Data Parallelism#
MLX enables efficient data parallel distributed training through its distributed communication primitives.
Training Example#
In this section we will adapt an MLX training loop to support data parallel distributed training. Namely, we will average the gradients across a set of hosts before applying them to the model.
Our training loop looks like the following code snippet if we omit the model, dataset, and optimizer initialization.
model = ...
optimizer = ...
dataset = ...
def step(model, x, y):
loss, grads = loss_grad_fn(model, x, y)
optimizer.update(model, grads)
return loss
for x, y in dataset:
loss = step(model, x, y)
mx.eval(loss, model.parameters())
All we have to do to average the gradients across machines is perform an
all_sum() and divide by the size of the Group. Namely we
have to mlx.utils.tree_map() the gradients with following function.
def all_avg(x):
return mx.distributed.all_sum(x) / mx.distributed.init().size()
Putting everything together our training loop step looks as follows with everything else remaining the same.
from mlx.utils import tree_map
def all_reduce_grads(grads):
N = mx.distributed.init().size()
if N == 1:
return grads
return tree_map(
lambda x: mx.distributed.all_sum(x) / N,
grads
)
def step(model, x, y):
loss, grads = loss_grad_fn(model, x, y)
grads = all_reduce_grads(grads) # <--- This line was added
optimizer.update(model, grads)
return loss
Using nn.average_gradients#
Although the code example above works correctly; it performs one communication per gradient. It is significantly more efficient to aggregate several gradients together and perform fewer communication steps.
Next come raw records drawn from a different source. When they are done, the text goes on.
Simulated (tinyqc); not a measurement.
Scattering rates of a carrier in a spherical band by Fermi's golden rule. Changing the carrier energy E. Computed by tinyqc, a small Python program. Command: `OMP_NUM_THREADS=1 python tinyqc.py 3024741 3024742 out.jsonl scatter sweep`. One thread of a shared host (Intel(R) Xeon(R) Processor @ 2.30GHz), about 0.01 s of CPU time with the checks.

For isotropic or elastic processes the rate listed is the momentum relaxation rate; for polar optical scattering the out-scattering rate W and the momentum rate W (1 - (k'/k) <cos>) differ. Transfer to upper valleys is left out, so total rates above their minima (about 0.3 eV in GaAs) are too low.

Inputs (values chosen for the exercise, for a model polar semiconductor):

This is the purpose of mlx.nn.average_gradients(). The final code looks
almost identical to the example above:
model = ...
optimizer = ...
dataset = ...
def step(model, x, y):
loss, grads = loss_grad_fn(model, x, y)
grads = mx.nn.average_gradients(grads) # <---- This line was added
optimizer.update(model, grads)
return loss
for x, y in dataset:
loss = step(model, x, y)
mx.eval(loss, model.parameters())